XorqBuckarooWidget: render xorq/ibis expressions natively without materializing to pandas

## Gap

Buckaroo today registers display formatters for `pd.DataFrame`, `pl.DataFrame`, and `geopandas.GeoDataFrame` (`widget_utils.py:101-111`). xorq / ibis expressions have no native rendering path — users have to call `.execute()`, which materializes the whole table to pandas before `BuckarooInfiniteWidget` picks it up. That defeats the push-down model that `XorqStatPipeline` (#691) was built for.

## What's missing

A `XorqBuckarooWidget` (and `XorqBuckarooInfiniteWidget`) that:

1. Takes an ibis/xorq expression as input and never `.execute()`s the whole thing.
2. Computes summary stats via `XorqStatPipeline` (already exists — single batched aggregate + per-column histograms run on the backend).
3. Pages through data via `expr.order_by(...).limit(page_size).offset(page * page_size)` queries — only the rows currently visible round-trip to Python.
4. Registers itself with `widget_utils.enable()` so `expr` in a notebook cell renders without an explicit `.execute()`.

## Architectural template

`LazyInfinitePolarsBuckarooWidget` (`buckaroo/lazy_infinite_polars_widget.py`) is the closest analog. It already handles the lazy/paginated case for Polars: stats computed once on the lazy plan, rows fetched on demand. Same shape works for xorq — substitute `pl.LazyFrame.collect_schema()` → `ibis.Table.schema()`, `pl.col(...).hist(...)` → `XorqStatPipeline`, lazy `.collect()` page slicing → `expr.limit().offset().execute()`.

## Tie-in with #700

#700 proposes folding all histogram queries into a single round-trip per phase. That's a prereq for `XorqBuckarooWidget` to feel snappy — N+1 round-trips per render hurts on remote backends (Snowflake, Postgres). Order is: land #700 first, then build the widget on top.

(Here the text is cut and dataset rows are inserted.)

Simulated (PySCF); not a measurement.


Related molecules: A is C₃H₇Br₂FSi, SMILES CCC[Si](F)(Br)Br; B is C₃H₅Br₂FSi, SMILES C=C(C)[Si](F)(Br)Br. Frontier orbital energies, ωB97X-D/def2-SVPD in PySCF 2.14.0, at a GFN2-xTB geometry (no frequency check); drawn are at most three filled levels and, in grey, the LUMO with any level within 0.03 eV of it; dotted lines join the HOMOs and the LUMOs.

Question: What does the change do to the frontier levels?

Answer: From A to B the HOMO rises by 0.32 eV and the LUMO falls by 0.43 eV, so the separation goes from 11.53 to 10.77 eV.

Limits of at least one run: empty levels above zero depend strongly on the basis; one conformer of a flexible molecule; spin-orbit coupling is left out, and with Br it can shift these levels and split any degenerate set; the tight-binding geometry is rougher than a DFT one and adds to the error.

## post_processing_method gap

Same issue blocks `post_processing_method` for xorq: `CustomizableDataflow._compute_processed_result` (`dataflow/dataflow.py:376`) passes `cleaned_df: pd.DataFrame` to `post_process_df`. The whole DataFlow chain (`raw_df` → `cleaned` → `processed` → `summary_sd` → `widget`) is pandas-shaped. A real xorq widget needs a `XorqDataFlow` analog that runs `cleaned`/`processed` on the expression itself.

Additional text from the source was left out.